Oaxacan Roasted Salsa
Broil in a shallow pan lined with aluminum foil:
3 - 6 tomatillos, husked and rinsed
2 tomatoes, whole
When they start to blacken on one side, flip them over and broil on the other side. Allow them to cool and slip off the tomato skins.
On a hot griddle or cast iron pan, toast:
3 cloves   garlic, unpeeled
3 dried pasilla chiles, split open and seeded
Turn the garlic to roast on all sides. Press the chiles down with a spatula for a few seconds and turn them over. Don't let the chiles blacken or they will become bitter.
Crumble the chiles into a blender, peel the garlic and add it, along with the roasted tomatoes and tomatillos and their juices. Add and blend to a coarse consistency:
1/4 t Mexican oregano
1/4 c warm water
1/2 t salt, to taste
Serve with tortilla chips, or as a salsa garnish for other dishes.
Notes & Variations:
  1. This traditional Salsa Oaxaquena recipe comes from our guest chef Laurie Mackenzie. It is normally made with Oaxacan pasilla chiles, which are smoked and dried, much like chipotles.

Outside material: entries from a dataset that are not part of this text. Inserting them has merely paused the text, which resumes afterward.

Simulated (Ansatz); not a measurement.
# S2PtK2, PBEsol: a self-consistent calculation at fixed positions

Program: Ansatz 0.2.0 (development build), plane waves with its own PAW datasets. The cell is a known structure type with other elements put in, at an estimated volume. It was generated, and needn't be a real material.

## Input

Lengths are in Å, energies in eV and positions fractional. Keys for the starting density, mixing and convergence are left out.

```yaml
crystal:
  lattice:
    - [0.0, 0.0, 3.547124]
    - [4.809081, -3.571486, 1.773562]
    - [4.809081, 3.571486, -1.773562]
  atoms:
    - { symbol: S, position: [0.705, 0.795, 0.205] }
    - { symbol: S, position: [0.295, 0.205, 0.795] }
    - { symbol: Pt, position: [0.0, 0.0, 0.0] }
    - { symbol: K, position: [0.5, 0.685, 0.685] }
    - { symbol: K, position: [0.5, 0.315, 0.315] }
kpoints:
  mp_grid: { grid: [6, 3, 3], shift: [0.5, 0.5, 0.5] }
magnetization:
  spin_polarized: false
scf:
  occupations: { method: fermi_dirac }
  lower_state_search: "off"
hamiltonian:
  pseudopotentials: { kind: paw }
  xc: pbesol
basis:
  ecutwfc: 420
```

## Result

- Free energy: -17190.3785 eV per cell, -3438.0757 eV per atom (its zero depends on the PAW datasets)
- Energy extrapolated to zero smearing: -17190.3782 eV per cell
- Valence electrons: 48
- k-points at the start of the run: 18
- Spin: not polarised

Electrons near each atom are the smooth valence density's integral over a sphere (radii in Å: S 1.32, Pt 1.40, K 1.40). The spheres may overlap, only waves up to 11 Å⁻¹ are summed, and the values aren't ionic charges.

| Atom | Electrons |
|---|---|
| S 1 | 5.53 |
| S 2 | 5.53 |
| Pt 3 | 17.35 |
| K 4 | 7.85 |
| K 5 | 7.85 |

  2. If you prefer, you can roast the tomatoes and tomatillos in a hot cast-iron pan on the stovetop. Use the same pan to roast the chiles and garlic.
  3. You can substitute other dried Mexican chiles, like chipotles (smoked jalapenos). If they are thick-fleshed they may be softened after roasting on the dry griddle by soaking them in warm water. Use that water when blending the salsa. You may substitute canned chipotles, if dried chiles are not available.